“Makar Sankranti is a well-known celebrated kite flying holiday that we have in India. It originated in the state of Gujarat, however, it’s celebrated all throughout India. It’s called by different names in different parts of India. For example, in northern India, we call it Lohri. It is a harvest festival dedicated to celebrating the sun god and it’s a day that everyone takes off from work to like thank all the harvest and things like that…more of a seasonal observance. One of the traditions we have on this holiday is kite flying which is meant to be a way that people would be exposed to the sun to get rid of the winter which kind of goes along with the harvest season that it brings.”
My roommate is from India and she talked about this kite-flying holiday. She came to know of this holiday at home. She doesn’t remember exactly what year or age she started participating in this holiday but “[she] remembers [she] was pretty young and kite flying was a pretty big thing.” She remembers it as a day when “everyone goes out and like sees the kites around…there’s a lot of competitions hosted in the neighborhood for who can fly the kite the longest.” This holiday is special to her because “it’s kind of like what Christmas is like for people over here.” It is a way for people to “get along with [their] family and spend time with [their] family.” This holiday is a way to “kind of like relax and connect with [one’s] community.”

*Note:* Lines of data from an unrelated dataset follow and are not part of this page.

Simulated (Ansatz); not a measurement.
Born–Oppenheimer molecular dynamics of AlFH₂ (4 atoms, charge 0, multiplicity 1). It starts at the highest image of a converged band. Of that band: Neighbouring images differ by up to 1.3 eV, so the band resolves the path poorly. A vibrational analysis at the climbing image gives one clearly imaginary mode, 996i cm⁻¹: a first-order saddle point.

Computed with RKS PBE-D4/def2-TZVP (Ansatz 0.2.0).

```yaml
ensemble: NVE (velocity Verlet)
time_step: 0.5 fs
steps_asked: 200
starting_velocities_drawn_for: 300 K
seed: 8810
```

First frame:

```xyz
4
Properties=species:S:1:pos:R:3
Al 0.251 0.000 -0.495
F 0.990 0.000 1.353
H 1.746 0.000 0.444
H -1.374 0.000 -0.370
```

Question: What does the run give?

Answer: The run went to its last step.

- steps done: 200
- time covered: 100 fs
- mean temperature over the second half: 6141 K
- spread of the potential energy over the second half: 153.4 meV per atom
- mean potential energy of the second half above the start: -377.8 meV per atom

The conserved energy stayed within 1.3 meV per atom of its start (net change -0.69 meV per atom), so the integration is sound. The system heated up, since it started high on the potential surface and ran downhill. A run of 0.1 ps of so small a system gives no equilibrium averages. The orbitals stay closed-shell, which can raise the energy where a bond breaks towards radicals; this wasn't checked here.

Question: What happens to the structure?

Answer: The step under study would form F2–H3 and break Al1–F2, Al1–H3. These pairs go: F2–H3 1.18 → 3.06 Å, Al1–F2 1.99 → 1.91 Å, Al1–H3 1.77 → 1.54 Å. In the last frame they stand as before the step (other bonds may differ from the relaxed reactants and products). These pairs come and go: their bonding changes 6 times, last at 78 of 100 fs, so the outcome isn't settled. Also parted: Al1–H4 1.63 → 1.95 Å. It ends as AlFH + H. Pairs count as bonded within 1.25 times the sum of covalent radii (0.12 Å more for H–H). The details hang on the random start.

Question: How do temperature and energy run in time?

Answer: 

This holiday supposedly marks the transition of the sun from the zodiac of Sagittarius to Capricorn. This holiday is set by the solar cycle and often includes many social events for the community to partake in. This holiday is celebrated in January and is regarded as important for spiritual practices. After talking with my friend, it seems as if the holiday now emphasizes social more than spiritual. I think the sun is still an important aspect of the holiday, but maybe not for the same reason from person to person. Oftentimes with holidays, even when they have lost some spiritual elements, they are still celebrated because people have been celebrating them for hundreds of years.